Abstract
In this paper we consider two-round secure computation protocols which use different communication channels in different rounds: namely, protocols where broadcast is available in neither round, both rounds, only the first round, or only the second round. The prior works of Cohen, Garay and Zikas (Eurocrypt 2020) and Damgård, Magri, Ravi, Siniscalchi and Yakoubov (Crypto 2021) give tight characterizations of which security guarantees are achievable for various thresholds in each communication structure .
In this work, we introduce a new security notion, namely, selective identifiable abort, which guarantees that every honest party either obtains the output, or aborts identifying one corrupt party (where honest parties may potentially identify different corrupted parties). We investigate what broadcast patterns in two-round MPC allow achieving this guarantee across various settings (such as with or without PKI, with or without an honest majority).
Further, we determine what is possible in the honest majority setting without a PKI, closing a question left open by Damgård et al. We show that without a PKI, having an honest majority does not make it possible to achieve stronger security guarantees compared to the dishonest majority setting. However, if two-thirds of the parties are guaranteed to be honest, identifiable abort is additionally achievable using broadcast only in the second round.

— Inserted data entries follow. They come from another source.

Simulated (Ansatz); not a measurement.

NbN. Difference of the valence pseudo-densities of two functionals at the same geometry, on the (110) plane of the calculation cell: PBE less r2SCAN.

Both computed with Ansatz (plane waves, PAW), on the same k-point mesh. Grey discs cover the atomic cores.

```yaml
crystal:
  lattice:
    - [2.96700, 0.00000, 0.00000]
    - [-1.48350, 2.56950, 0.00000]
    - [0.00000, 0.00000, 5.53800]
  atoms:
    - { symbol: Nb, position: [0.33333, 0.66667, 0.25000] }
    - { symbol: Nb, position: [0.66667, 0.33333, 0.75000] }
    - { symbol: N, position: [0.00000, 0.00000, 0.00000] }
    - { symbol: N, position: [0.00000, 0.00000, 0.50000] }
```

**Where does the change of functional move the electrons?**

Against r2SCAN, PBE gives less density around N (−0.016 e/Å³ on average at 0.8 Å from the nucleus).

We use fundamentally different techniques from the previous works to avoid relying on private communication in the first round when a PKI is not available, since assuming such private channels without the availability of public encryption keys is unrealistic. We also show that, somewhat surprisingly, the availability of private channels in the first round does not enable stronger security guarantees unless the corruption threshold is one.
S. Yakoubov—Funded in part by the European Research Council (ERC) under the European Unions’s Horizon 2020 research and innovation programme under grant agreement No 669255 (MPCPRO) and No 803096 (SPEC).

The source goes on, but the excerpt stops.